Using Apache Sedona in Code Repositories

We are working on geospatial data pipelines and trying to get Apache Sedona set up within code repositories. We’re having trouble actually being able to use Sedona in the transforms, though. I’ve checked out this doc which introduces the @geospatial decorator (https://www.palantir.com/docs/foundry/geospatial/vector_data_in_transforms) but it looks like this is being deprecated. Additionally, I tried to locate the geospatial-tools library within the Foundry code repository, but it’s not showing up when I search (so I’m actually unable to use the @geospatial decorator at all).

Would appreciate any advice here on methods/best practices for using Sedona within transforms. I was able to use the “GEOSPARK” spark profile, but it seems that this doesn’t allow us to actually use Sedona (it looks like it configures the Spark cluster but doesn’t allow us to actually use Sedona)

It seems another user had this issue a few years ago: https://stackoverflow.com/questions/73254417/can-not-add-geospatial-tools-dependency-to-palantir-foundry-code-repository

Ideally, I’d like to be able to interact directly with Sedona at the code level rather than in pipeline builder. We have some Sedona logic that we’ve verified can run on a local spark cluster, but moving this into Foundry has been proven to be quite the challenge.

Thanks so much in advance for the help.

Sorry to hear that you’ve been having trouble getting this set up! Here’s a brief guide that I can confirm works now on a freshly bootstrapped transforms-python repository.

  1. Add the following section at the bottom of the transforms-python/build.gradle file. Note that the exact versions of these libraries available in your environment may differ (you can search in the Libraries panel of a transforms-java repository to see what is available). Also note that you may need to manually add external-jar to your repository’s backing artifact repositories (in my case, it was added automatically after an initial check run failed).
dependencies {
    condaJars "org.apache.sedona:sedona-spark-shaded-3.4_2.12:1.6.0"
    condaJars "org.datasyslab:geotools-wrapper:1.6.0-28.2"
}
  1. Add the apache-sedona conda dependency.

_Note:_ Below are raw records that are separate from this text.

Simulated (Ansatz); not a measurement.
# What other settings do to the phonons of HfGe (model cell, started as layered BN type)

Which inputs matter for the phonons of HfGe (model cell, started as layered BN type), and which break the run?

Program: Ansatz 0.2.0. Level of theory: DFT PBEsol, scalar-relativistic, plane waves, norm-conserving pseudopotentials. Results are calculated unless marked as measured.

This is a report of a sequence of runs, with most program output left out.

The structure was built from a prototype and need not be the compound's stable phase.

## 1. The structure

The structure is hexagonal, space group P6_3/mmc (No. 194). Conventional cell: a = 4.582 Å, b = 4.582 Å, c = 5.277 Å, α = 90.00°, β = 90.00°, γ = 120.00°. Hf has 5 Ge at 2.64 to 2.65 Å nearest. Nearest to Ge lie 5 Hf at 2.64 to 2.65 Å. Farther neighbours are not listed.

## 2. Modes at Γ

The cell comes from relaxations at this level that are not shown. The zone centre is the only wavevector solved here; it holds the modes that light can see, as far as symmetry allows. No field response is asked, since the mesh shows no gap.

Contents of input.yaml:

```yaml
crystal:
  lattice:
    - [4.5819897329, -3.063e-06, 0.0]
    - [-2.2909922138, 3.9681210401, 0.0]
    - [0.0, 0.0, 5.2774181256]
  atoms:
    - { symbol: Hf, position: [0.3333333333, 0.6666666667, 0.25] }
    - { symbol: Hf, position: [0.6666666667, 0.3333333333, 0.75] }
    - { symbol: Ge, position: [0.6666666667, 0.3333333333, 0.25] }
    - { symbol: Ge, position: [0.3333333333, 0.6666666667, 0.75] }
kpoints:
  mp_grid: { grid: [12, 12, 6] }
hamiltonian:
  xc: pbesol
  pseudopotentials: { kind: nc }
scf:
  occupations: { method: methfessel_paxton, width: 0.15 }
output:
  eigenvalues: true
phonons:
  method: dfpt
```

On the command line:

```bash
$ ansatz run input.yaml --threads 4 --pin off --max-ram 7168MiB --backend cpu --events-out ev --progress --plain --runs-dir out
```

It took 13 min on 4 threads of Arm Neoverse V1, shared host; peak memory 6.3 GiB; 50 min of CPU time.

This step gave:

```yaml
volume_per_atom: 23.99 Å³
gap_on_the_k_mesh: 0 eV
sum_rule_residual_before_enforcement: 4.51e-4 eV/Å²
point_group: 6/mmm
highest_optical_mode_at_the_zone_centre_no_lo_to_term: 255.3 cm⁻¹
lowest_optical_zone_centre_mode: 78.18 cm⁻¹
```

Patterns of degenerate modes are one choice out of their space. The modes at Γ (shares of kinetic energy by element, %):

  2. Verify that things work with the following sample code. It seems that SedonaRegistrator doesn’t work properly in Code Repositories preview, but it worked fine for me in VSCode Preview and during an actual build.

from pyspark.sql import functions as F
from sedona.register import SedonaRegistrator
from sedona.sql import st_constructors as stc
from transforms.api import Output, transform_df


@transform_df(
    Output("..."),
)
def compute(ctx):
    SedonaRegistrator.registerAll(ctx.spark_session)
    df = ctx.spark_session.sql("SELECT array(0.0, 1.0, 2.0) AS values")

    min_value = F.array_min("values")
    max_value = F.array_max("values")

    return df.select(stc.ST_Point(min_value, max_value).alias("point"))